And ordinary Kindred is. I never had the feeling that Boyd was particularly interested in him as a character, for he has few quirks other than his idiosyncratic way with binary decisions, and he serves here mainly as a lesson on how an intelligent person can 'disappear' in today's metropolis simply by shedding the documents and devices through which our identity is acknowledged and connected with others. Kindred obliges his creator by behaving very much like a blank slate once he has opted for invisibility.
The author has more fun with Ingram Fryzer, CEO of Calenture Deutz — named after the man who took the life of the playwright Christopher Marlowe in 1593 — and with ex-army freelance hitman Jonjo Case who follows Kindreds's trail up and down the Thames.
There's also a river cop called Rita Nashe — after Thomas Nashe, sixteenth century author of The Unfortunate Traveller — who at first looks as if she will play a key role in unravelling the conspiracy, but is then disappointingly reassigned to romantic interest duty.
Several other members of Boyd's rather Dickensian cast of secondary characters — beggars, hookers, mercenaries, preachers, corporate manipulators and sink estate low-lifes — have this under-developed or under-utilised feel. Yet it was only when the end was upon me that I had any sense that there might have been some sort of intermittent malfunction along the way.
We were certainly denied the classic Hollywood climax in Boyd's Costa Prize-winning last novel Restless, but here the absence of resolution is almost complete: hardly a strand in this multi-stranded narrative is ultimately consummated in the way that readers of less literary thrillers (or indeed Dickens) might expect.
What we get isn't exactly a frustrating conclusion — though I wondered why the promising allusions to the formation of super-storms at the start had deteriorated into a platitudinal discussion between Adam and Rita about the meanings possibly portended by all the connections and coincidences Boyd has woven into the narrative— but this failure to dish out justice, except in the most indirect of ways, felt to me like an authorial affectation — of the sort you might expect of Adam Kindred himself; a man we often see struggling to make the most practical choice.
So, Ordinary Thunderstorms is successful to a point as a modern corporate thriller, and successful to a point as a vehicle for Boyd's habitual literary theme-building and the particular exploration of London's sub-digital underbelly he has undertaken here.
It would have been better if the small defect in one aspect of this novel had been matched by an excess of achievement in the other, but what we have instead is a double deficiency, albeit minor on both counts.

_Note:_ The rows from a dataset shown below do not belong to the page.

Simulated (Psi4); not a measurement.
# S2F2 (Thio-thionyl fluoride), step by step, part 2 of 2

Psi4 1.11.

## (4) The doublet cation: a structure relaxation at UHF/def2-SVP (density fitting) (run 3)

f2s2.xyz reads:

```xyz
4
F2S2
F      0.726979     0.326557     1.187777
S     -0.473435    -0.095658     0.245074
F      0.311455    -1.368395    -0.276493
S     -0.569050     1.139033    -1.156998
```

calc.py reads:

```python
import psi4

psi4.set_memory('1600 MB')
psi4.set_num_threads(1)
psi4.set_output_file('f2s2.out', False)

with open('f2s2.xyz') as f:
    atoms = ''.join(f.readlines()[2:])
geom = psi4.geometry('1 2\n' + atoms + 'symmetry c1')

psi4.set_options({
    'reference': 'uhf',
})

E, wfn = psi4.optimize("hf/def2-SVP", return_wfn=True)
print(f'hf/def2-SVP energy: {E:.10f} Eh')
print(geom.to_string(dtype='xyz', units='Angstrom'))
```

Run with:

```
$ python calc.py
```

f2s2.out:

But in one area it is a model for emulation: that of the expert delivery of the 'free indirect' style, where the prose is composed in the third person, but so clearly from the immediate perspective of the character in the frame, that the effect is very similar to first person narration. This is something that was picked up by Felix Francis, son of Dick, when Boyd appeared on the Mayo books podcast in September. He's never tried a third person story, he confessed, but Boyd had provided him with an education about how it could be done without the side-effect of Tolstoyian omniscience.
1 comment:
Sounds great--I'm going to buy it.
Just started the new Pynchon, Inherent Vice, and it's hilarious. Much more like The Crying of Lot 49 than any of his recent novels...and "only" 400-some pages!